Leek confit is one of those things that once you make it and use, you’ll want to have it around all the time. It takes very little effort, not a lot of time, and it gives back, and gives back, and gives back! I stir it into vegetables sauteing on the stove, warm it and scoop it onto crostini with dots of baked tomato and slivers of parmesan for unexpected company, and mix it with gruyere for yummy tartlets. The places you can use this are only limited by your imagination. Molly of Orangette wrote a wonderful article on Leek confit that you can read here. The method is so simple you’re not going to believe it. Here’s mine.
1/4 cup (1/2 stick) unsalted butter
2 tbsp. olive oil
4 large leeks (white and pale green part only)
1/4 cup water
1/2 tsp. salt
1/2 tsp. white pepper
First, halve your leeks lengthwise and cut them into 1/4-inch slices. You should have about 5 cups. Fill a large bowl with cold water and send the leeks in for a swim. Gently swish them around and let them soak for about 30 minutes. All the grit caught between the leaves will sink to the bottom and you’ll be left with clean, shiny leek pieces.
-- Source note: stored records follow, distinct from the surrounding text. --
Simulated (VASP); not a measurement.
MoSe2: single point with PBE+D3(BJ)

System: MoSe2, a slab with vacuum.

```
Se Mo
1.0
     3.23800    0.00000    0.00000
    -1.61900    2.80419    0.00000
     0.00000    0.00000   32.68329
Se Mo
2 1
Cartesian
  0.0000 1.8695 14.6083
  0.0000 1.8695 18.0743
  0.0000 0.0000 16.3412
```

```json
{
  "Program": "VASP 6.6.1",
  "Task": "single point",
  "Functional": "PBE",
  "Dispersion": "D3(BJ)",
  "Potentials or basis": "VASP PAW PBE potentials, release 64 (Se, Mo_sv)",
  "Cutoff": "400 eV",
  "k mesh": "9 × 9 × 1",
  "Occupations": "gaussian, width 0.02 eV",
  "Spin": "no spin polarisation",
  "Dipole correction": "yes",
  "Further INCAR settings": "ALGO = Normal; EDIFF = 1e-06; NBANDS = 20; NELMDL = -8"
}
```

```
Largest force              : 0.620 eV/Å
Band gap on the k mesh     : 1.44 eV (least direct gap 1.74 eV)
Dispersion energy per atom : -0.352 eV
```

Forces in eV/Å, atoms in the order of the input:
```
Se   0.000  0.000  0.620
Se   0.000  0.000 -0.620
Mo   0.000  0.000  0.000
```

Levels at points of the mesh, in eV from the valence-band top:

Carefully scoop them out onto a kitchen towel or paper and blot lightly. Melt the butter and oil in a large skillet. Add the leeks and salt and pepper. Stir to coat the leeks with the butter and oil and cook on medium heat until they wilt down, about 10 minutes. Add the water and cover for 10 minutes. Uncover and let the water cook out and continue to cook and stir occasionally until the leeks are soft and silky.
Taste a couple, checking for seasoning and add more salt and pepper to your taste. Remove to a storage container and you’re all set!
You can keep these in the refrigerator for up to 1-1/2 weeks, but I’ve never had them last that long. Enjoy!